These are published chapters from my book The real Internet of Things, published on January 1st, 2017.
So we’ve talked through the various concepts. But what does this all get us? How is this the future of technology and humanity?
There have been three main themes throughout this book:
That we can predict the future of technology through our understanding of what humans ultimately want as a species.
That human-to-technology interface is about to fundamentally change by abstracting technology behind natural interfaces.
That we’re moving towards a bottom-up and evolution-based model vs. one that’s top-down and design-based.
We cannot know what technology will be capable of in the future, but the more we understand ourselves the more we will know exactly how it’ll be used. That dynamic is the key to our predictive power.
We are the imperfect pothole, and technology is the puddle inside. Know the shape of the container and you’ll know the shape of what fills it.
Given that perspective, technology is perhaps best defined as:
An artificial layer of abstraction that converts an entity’s desire into reality.
Technology is what fills the gap between the world we have and the world we want, and in that sense it is far more predictable than most realize.

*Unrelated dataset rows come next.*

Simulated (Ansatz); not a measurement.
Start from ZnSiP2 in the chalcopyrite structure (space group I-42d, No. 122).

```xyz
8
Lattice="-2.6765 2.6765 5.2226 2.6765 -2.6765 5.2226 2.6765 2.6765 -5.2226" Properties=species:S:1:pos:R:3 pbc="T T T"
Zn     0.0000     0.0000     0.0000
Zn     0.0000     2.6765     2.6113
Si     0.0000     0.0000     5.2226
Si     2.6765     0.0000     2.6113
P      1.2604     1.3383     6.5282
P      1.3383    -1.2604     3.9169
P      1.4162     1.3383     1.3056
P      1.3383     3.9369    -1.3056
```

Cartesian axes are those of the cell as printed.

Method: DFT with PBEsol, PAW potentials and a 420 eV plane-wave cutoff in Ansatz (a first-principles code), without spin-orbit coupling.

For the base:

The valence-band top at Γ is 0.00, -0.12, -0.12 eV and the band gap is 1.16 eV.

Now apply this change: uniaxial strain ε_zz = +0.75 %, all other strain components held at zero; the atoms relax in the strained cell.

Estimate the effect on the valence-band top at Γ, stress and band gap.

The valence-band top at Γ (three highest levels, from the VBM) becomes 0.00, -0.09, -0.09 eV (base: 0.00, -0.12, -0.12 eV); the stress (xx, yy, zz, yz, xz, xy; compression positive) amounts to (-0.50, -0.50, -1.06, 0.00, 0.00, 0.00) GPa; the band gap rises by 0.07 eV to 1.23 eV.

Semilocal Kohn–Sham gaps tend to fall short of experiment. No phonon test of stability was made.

With regard to interface, the future of technology is one where technology usage becomes more natural, more invisible, and completely abstracted. Poking at applications applications with fingers or keyboards is identical to running clothes up and down a washing board—in a river.
We’re not just moving to a model where humans interact with their computers via voice, text, and gestures—that’s a small detail in the larger point.
What we’re moving toward is a model where humans don’t really interact with computers at all. Instead, humans will interact with assistants who then interact with computers on our behalf. It’s mediation. It’s abstraction. It’s humans simply wanting or needing things, naturally communicating those needs implicitly, or explicitly, and having those things simply happen.
The world becomes transparently curated and reconfigured around us according to our preferences.
Finally, daemonization will unify a person’s identity into a single source of truth that lives where it should: with you.
Instead of being the fleshy, abstracted subject of thousands of imperfect databases, you will become the single authority for who you are, your realtime state, what you care about, and how you prefer to interface with everything else.
It will allow us to know the state of the world in realtime, to parse that information continuously, and to use technology to shape our lives according to our values.
This not a technology upgrade, it’s a humanity upgrade.
It’s knowledge of, and connection with, all other objects through our respective daemons—allowing you the ability to create and exchange value in realtime.
It will transition us from a model where institutions slowly and imprecisely interact with other institutions about us, to a model where we interact and exchange value with each other.
This is the real Internet of Things.